File :-(, x, )
Anonymous
I work at a grocery store comprised of mostly female employees. Since most of them are girly girl types, myself and the three other guys at work usually end up doing most of the heavy stocking.

Long story short, this means alot of deadlifting, pressing, etc. Most of the time it isn't extremely heavy weight, but I'm doing this exercise about 100 times a day or more depending on the work load. This makes me sore and makes it hard for me to justify doing deadlifts and overhead presses when I get home. It makes work the next day absolute hell.

Am I going to physically harm myself working out like this after work? Should I just treat my normal workday as a workout and leave it at that? The only problem is I can't gauge the weight that I'm deadlifting, it's always somewhere between "light" and "holy fuck, fuck this job."
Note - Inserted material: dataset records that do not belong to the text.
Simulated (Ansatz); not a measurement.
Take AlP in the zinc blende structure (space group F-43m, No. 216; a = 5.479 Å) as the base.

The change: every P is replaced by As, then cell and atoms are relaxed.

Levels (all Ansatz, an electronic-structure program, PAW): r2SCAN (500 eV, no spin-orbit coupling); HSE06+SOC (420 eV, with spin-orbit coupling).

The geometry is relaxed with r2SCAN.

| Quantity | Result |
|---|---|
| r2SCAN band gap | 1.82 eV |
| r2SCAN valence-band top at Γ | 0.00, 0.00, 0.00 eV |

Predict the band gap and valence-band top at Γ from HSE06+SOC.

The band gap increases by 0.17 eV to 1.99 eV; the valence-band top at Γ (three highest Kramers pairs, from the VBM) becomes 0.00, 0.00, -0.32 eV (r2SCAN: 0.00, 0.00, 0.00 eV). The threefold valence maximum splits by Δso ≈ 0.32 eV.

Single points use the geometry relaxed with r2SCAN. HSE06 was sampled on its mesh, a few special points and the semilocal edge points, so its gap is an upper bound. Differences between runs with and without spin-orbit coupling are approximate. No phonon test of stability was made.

TL;DR. Not quitting job, qqing, drama queen.
>> Anonymous
You're going to have to ease into a training program, given how much physical work you do during the day.

It'll be slow going, but it's not impossible.
>> Anonymous
>>45303
To clarify: I used to unload electronics equipment from trucks for a living. The average dolly load was between 300 and 600 pounds and we would have to carry big spools of wiring up stairs and ramps and shit. During the busy season I only had enough energy for work, eating and hygiene. During the slow months, though, I was able to work out like a monster because of the volume of output I was used to.

Makes sense?
>> Anonymous
Depends. What are you going for? Gaining mass? Muscle definition? Or gaining strength?
>> Anonymous
I'd leave your workday as your workout, and do heavy lifts on weekends (or whatever days you don't work).

Your workday is going to give you endurance, so you want to work entirely on strength when you do have breaks.